I'm trying to understand the function lmer. I've found plenty of information about how to use the command, but not much about what it's actually doing (save for some cryptic comments here: http://www.bioconductor.org/help/course-materials/2008/PHSIntro/lme4Intro-handout-6.pdf). I'm playing with the following simple example:
library(data.table)
library(lme4)
options(digits=15)
n<-1000
m<-100
data<-data.table(id=sample(1:m,n,replace=T),key="id")
b<-rnorm(m)
data$y<-rand[data$id]+rnorm(n)*0.1
fitted<-lmer(b~(1|id),data=data,verbose=T)
fitted
I understand that lmer is fitting a model of the form Y_{ij} = beta + B_i + epsilon_{ij}, where epsilon_{ij} and B_i are independent normals with variances sigma^2 and tau^2 respectively. If theta = tau/sigma is fixed, I computed the estimate for beta with the correct mean and minimum variance to be
c = sum_{i,j} alpha_i y_{ij}
where
alpha_i = lambda/(1 + theta^2 n_i)
lambda = 1/[\sum_i n_i/(1+theta^2 n_i)]
n_i = number of observations from group i
I also computed the following unbiased estimate for sigma^2:
s^2 = \sum_{i,j} alpha_i (y_{ij} - c)^2 / (1 + theta^2 - lambda)
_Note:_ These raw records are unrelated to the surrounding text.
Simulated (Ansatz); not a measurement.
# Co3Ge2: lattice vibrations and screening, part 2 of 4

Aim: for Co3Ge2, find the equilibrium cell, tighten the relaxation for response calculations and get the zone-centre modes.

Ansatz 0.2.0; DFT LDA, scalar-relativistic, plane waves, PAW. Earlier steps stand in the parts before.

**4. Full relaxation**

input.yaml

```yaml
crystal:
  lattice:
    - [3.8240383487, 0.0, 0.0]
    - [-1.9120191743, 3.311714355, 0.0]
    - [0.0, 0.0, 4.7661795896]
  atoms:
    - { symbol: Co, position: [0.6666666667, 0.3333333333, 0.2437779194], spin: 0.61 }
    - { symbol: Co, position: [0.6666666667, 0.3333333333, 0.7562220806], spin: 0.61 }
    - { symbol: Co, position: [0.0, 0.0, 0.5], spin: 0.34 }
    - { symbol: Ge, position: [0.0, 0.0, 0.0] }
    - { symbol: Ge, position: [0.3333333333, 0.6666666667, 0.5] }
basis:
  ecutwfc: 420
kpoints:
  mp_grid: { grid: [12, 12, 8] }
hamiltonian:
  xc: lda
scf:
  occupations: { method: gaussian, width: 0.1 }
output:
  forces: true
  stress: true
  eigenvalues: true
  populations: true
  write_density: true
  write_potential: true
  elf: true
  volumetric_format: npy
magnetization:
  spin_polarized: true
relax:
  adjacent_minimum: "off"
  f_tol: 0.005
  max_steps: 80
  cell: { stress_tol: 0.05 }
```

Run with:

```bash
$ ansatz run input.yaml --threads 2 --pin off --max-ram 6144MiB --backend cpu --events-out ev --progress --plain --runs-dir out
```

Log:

These estimates seem to agree with what lmer produces. However, I can't figure out how log likelihood is defined in this context. I calculated the probability density to be
pd(Y_{ij}=y_{ij}) = \prod_{i,j}[f_sigma(y_{ij}-ybar_i)]
* prod_i[f_{sqrt(sigma^2/n_i+tau^2)}(ybar_i-beta) sigma sqrt(2 pi/n_i)]
where
ybar_i = \sum_j y_{ij}/n_i (the mean of observations in group i)
f_sigma(x) = 1/(sqrt{2 pi}sigma) exp(-x^2/(2 sigma)) (normal density with sd sigma)
But log of the above is not what lmer produces. How is log likelihood computed in this case (and for bonus marks, why)?
Edit: Changed notation for consistency, striked out incorrect formula for standard deviation estimate.